Buying enough insurance is crucial. Without the right coverage in place, a disaster could quickly drain a person’s bank account and leave them without the funds they need to rebuild or restore themselves to the position they were in before tragedy struck.
But, while everyone needs to make sure they have enough insurance — including car insurance, home insurance, and life insurance — it’s important not to go overboard either. Having too much insurance can be a bad financial choice.
The downsides of having too much insurance
Having too much insurance may seem like a good problem to have, but that’s not necessarily the case.
For one thing, an insurance company isn’t going to pay out more than a claim is worth. This could be an issue for things like home or auto insurance. A homeowner who has a policy with $300,000 of coverage for personal property but who only owns $100,000 of personal property is paying for added protection they aren’t really getting. If their property is destroyed, the insurer is going to want to see an inventory and receipts to estimate the value of their items and will only pay out what it would cost to replace property they actually had.
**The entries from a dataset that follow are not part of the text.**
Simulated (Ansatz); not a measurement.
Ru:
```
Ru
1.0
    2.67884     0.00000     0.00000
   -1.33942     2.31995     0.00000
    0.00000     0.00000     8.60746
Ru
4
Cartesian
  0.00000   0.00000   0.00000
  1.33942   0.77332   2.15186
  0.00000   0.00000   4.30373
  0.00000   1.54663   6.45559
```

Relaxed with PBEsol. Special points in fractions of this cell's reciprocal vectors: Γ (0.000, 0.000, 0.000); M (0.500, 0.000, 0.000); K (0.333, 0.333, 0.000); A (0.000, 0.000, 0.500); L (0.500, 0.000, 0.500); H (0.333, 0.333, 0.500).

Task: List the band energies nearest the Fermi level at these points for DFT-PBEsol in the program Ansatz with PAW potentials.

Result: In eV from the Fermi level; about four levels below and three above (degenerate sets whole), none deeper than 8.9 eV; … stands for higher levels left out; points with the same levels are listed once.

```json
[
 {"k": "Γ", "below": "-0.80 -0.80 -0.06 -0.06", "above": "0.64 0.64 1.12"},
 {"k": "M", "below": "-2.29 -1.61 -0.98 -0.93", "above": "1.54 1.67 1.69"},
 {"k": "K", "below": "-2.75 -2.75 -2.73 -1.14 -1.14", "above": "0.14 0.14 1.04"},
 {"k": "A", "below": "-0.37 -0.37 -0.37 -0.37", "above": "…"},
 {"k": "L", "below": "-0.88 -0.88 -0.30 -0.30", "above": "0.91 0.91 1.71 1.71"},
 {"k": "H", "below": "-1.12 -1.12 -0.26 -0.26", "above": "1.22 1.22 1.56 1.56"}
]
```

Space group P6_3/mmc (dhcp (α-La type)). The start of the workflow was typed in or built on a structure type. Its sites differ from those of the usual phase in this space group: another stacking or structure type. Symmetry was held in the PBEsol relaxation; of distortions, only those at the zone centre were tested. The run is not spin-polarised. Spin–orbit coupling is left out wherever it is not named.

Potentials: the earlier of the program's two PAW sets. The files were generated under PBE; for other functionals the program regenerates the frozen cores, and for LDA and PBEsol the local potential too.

A second issue is that buying more insurance than needed comes at a big cost since premiums go up when the policy limits increase and when additional types of coverage are added. A driver who pays for roadside assistance coverage who already has AAA is really just wasting money on this unnecessary protection. They’re paying higher car insurance premiums for a kind of coverage that doesn’t offer them any actual value.
How to determine how much insurance is enough
Since it’s silly to pay higher premiums for unnecessary insurance coverage or insurance coverage that doesn’t even really provide added protection, it’s important to think about how much insurance coverage is actually needed.
First, consider the value of the property that is being insured. Whether it’s a car, house, or personal property, it’s possible to estimate how much it is worth. Make sure policy limits on an insurance policy don’t exceed the amount the insurer would pay based on the value of the property that is being insured.
Second, think about what is actually being purchased when buying insurance coverage. A policyholder purchasing protection does so in order to transfer the risk of loss to an insurer. It makes sense to transfer the risk of certain kinds of losses — like a totaled vehicle — to an insurer. But it doesn’t make sense to transfer the risk of very minor losses or to transfer risk when there would be no actual loss at all.
By taking the time to consider these issues, insurance buyers can avoid getting either more coverage than they need or higher policy limits than they would really require. They can pay premiums only for protection that is valuable to them and can make sure they are protected from serious risks while avoiding enriching an insurance company for no reason.